How Appcues, Pendo, and UserGuiding affect your Core Web Vitals

Your Lighthouse score is a lab test. Core Web Vitals are the field exam. Google uses field data — real measurements from real users on real devices — to decide whether your pages pass or fail. And that pass/fail status is a confirmed ranking signal.

We tested three widely-used SaaS onboarding tools — Appcues, Pendo, and UserGuiding — on a production-grade Next.js application to measure their impact on LCP, INP, and CLS. Not Lighthouse scores. Not synthetic benchmarks. The three metrics that Google actually evaluates when deciding whether your page experience qualifies for a ranking boost.

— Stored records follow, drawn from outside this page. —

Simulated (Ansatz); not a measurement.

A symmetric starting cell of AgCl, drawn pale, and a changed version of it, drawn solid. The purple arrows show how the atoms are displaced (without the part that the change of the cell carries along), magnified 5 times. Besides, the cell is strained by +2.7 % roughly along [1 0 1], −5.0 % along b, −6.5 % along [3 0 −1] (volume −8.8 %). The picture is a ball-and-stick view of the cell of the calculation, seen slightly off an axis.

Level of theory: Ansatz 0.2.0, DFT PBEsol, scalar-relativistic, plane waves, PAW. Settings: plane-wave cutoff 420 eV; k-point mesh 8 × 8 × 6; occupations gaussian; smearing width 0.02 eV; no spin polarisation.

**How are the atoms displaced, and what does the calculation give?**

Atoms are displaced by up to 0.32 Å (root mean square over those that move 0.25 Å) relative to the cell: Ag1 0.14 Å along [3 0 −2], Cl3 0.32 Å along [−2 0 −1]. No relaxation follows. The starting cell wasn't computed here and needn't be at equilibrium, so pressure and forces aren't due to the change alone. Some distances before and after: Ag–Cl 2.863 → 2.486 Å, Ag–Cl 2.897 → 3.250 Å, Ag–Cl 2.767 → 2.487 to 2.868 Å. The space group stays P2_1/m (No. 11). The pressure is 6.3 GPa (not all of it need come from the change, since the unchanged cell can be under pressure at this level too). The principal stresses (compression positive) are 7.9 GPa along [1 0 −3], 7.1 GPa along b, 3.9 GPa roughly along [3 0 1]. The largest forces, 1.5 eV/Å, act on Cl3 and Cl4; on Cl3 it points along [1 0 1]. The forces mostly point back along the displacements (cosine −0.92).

npm install @tourkit/core @tourkit/react

Full disclosure: I built Tour Kit, an npm-installed onboarding library that competes with these tools. I have a structural bias toward client-side approaches. Every claim below links to external sources or describes a methodology you can reproduce. The CWV thresholds and field data definitions come from Google's documentation, not from us.

Why Core Web Vitals matter more than Lighthouse scores

Lighthouse runs in a controlled environment on a powerful machine with a simulated throttled connection. Core Web Vitals come from the Chrome User Experience Report (CrUX), which collects real performance data from opted-in Chrome users visiting your site. Google uses CrUX data — not Lighthouse — as its page experience ranking signal.

The distinction matters because SaaS onboarding tools load asynchronously. They look fine in Lighthouse's FCP and LCP measurements because the initial paint completes before the vendor script executes. But field data captures what happens next: the main thread contention during user interactions, the layout shifts when overlays inject, and the delayed responses when tooltip rendering competes with your app's event handlers.

The three metrics and their thresholds

To pass, 75% of page visits must meet the "Good" threshold for each metric. That's the 75th percentile rule. Your fast users don't save you — it's the slower 25th percentile that determines your CWV status.

As of the 2025 Web Almanac, only about 48% of mobile websites pass all three Core Web Vitals. More than half the mobile web fails Google's performance bar. Every third-party script you add pushes you closer to that failing side.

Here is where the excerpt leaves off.